The Porsche 928 should be irresistible to car enthusiasts who bemoan the high prices of vintage cars these days. Prices for these supercars have remained subdued and while I loathe predictions (“It’s difficult to make predictions, especially about the future” – Danish proverb, often attributed to Yogi Berra), the 928 will likely mature into a higher price realm one of these days. Launched in 1977, this model was a response to the 911’s problems: it spun ’round like a carousel when pressed yet wasn’t very powerful, it was uncomfortable, and it looked weird. Porsche 911 production in the 1960s amounted to just a few thousand each year. Also, US emissions and safety regulations were coming into view, agonizing the engineering team. Rather than fixing the 911, Porsche decided a GT was the answer. Gestation began in 1971, and fully six years later, out popped the 928. With a brand new water-cooled V8 and a conventional layout, the new car sent Porsche-philes away hissing and spitting, but new buyers flocked to the model. Here on craigslist is a 1979 Porsche 928 with an asking price of $25,500. This car can ferry you home from Burnsville, North Carolina. Thanks to PRA4SNW for sending in this great tip!
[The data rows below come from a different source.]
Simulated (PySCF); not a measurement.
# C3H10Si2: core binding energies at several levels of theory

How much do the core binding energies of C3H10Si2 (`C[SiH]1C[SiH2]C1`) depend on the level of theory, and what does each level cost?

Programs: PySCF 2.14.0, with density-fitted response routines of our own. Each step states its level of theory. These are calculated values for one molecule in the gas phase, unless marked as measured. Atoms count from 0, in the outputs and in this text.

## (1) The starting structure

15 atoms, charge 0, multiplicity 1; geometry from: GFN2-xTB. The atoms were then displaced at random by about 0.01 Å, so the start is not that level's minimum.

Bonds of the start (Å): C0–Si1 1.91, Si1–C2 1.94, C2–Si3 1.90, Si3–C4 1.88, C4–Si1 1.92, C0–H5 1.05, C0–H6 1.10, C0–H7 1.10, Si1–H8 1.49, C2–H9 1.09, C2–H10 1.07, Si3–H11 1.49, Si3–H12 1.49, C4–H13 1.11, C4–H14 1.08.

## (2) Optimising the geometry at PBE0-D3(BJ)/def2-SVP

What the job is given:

These cars provide a silky, competent ride without losing the sporting feel we all want. The 4.5-liter Bosch-injected aluminum V8 makes 220 hp. The power plant is mated to a five-speed transaxle for a near-50/50 weight distribution. Schooled by the 911’s poor habit of snap-around, Porsche introduced the Weissach axle to ensure  -without a doubt – that even in the most aggressive hands, the 928 would steer straight and true on the hairpins. The seller indicates the motor has been re-sealed and the timing belt is new; the water pump and clutch cylinders were replaced, and brake work was performed – all receipts are with the car. The 928 will rocket from zero to sixty in seven seconds, and you won’t know how you got there – it’s that mannerly.

The interior is a B+ at the least, with no visible wear on the seats or dash. Clean up the driver’s heel pad by the pedals, and you might not know this car has traveled 82,000 miles. The AC has been serviced, the ignition and door locks are new, and the radio is Bluetooth-capable. Later cars acquired a lot of power-assisted functions in the cabin, which can be annoying to fix; early cars are simpler.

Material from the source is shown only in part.